Today I tried something new. We usually get all dressed to go outside and play in the field, but today, I tried something new. It wasn’t a big change. It wasn’t awe inspiring or even all that brilliant. However, I tried this new thing, and it had results. You may think these results are not huge, but in my mind, they are BIG.
You see, we get dressed into our wellies and slickers, or our winter coats and our mitts (depending on the weather, and we go outside. We try to stop at “our” tree and look to see what it’s doing to get ready for winter (I’ll talk about those observations later). But today, we started at the carpet in our classroom and I asked a very basic question to these 4 and 5 year olds. I asked, “What’s your plan for outside?”
Instantly, hands shot up. (Yes, they have figured that out on their own) “I’m going to look for bugs and see if they are underground!” C said. “Ooh, lets see if they are getting ready to hibernate!” O mentioned. (Guess what we are exploring about for science). “Leaves! I want to find more leaves!” Y remarked excitedly.
Some of the munchkins just wanted to roll down the hills and that was just fine. That was their plan. Roll and run and see how rolling works. One wanted to hunt for earthworms, because he loves earthworms and wants to show his friends. A rallying cry of “Freeze Tag!” was called by a gaggle of boys.

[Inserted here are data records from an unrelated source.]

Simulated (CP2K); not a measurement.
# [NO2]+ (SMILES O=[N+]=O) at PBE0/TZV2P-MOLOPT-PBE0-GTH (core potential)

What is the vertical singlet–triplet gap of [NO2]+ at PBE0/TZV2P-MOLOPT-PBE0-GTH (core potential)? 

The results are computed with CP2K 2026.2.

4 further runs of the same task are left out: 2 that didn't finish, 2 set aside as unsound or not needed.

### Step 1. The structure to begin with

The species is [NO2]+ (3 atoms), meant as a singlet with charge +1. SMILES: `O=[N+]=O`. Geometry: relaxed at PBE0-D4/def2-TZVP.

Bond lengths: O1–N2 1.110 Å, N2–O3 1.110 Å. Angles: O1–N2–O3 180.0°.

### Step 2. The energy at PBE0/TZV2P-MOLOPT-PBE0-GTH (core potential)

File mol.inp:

I realized in that moment that I had underestimated these small geniuses again. We hadn’t ever verbalized our ideas for outside explorations, yet they were teeming with ideas of what to do and look for. They were thinking. Really thinking and figuring it out in their heads with their prior knowledge of our outdoor space. Imagine if I asked that before “centers” time or when they came inside every day. Oh, the possibilities in the planning mind of a 4 or 5 year old.
For the first time since we started going outside, these people didn’t wrestle and rough house. They could have. It’s the time they are allowed to. But today, they searched. We found dry sap on a tree, discovered a tree had been cut down and looked at the rings in the trunk. We used the trunk as a stage to sing our new favourite song, Oh Canada. Icy chunks of dirt were discovered by an area we have never explored before, and we looked at the layers in these “mudsicles”. Geese flying overhead had us looking at the shapes they created and the circles they flew in while they started to land. Spiders were disturbed in their nooks and crannies as we hunted for bugs and earthworms. Grass stains were numerous and muddy hands became the norm during our time. R even climbed the highest she ever had in the fork tree. The leaves on our tree have all fallen off and there was great concern that it had died, until NMR remembered the word “dormant” and convinced others the tree was just getting ready for a long winter sleep.
I learned today that these kids of mine have plans. Plans that I can help them with if I simply ask. I need to ask. I need to put the day plan aside more often and just ask these kids, “what’s your plan?”
As an aside, you may be wondering how this relates to my Technology Project. I am focusing on helping other teachers in urban areas access nature in the concrete jungle. This will tie in when we start using our iPads and Cameras to document what we are observing, doing some scavenger hunts while online and more. It will all tie together.
Trust me. I have a plan.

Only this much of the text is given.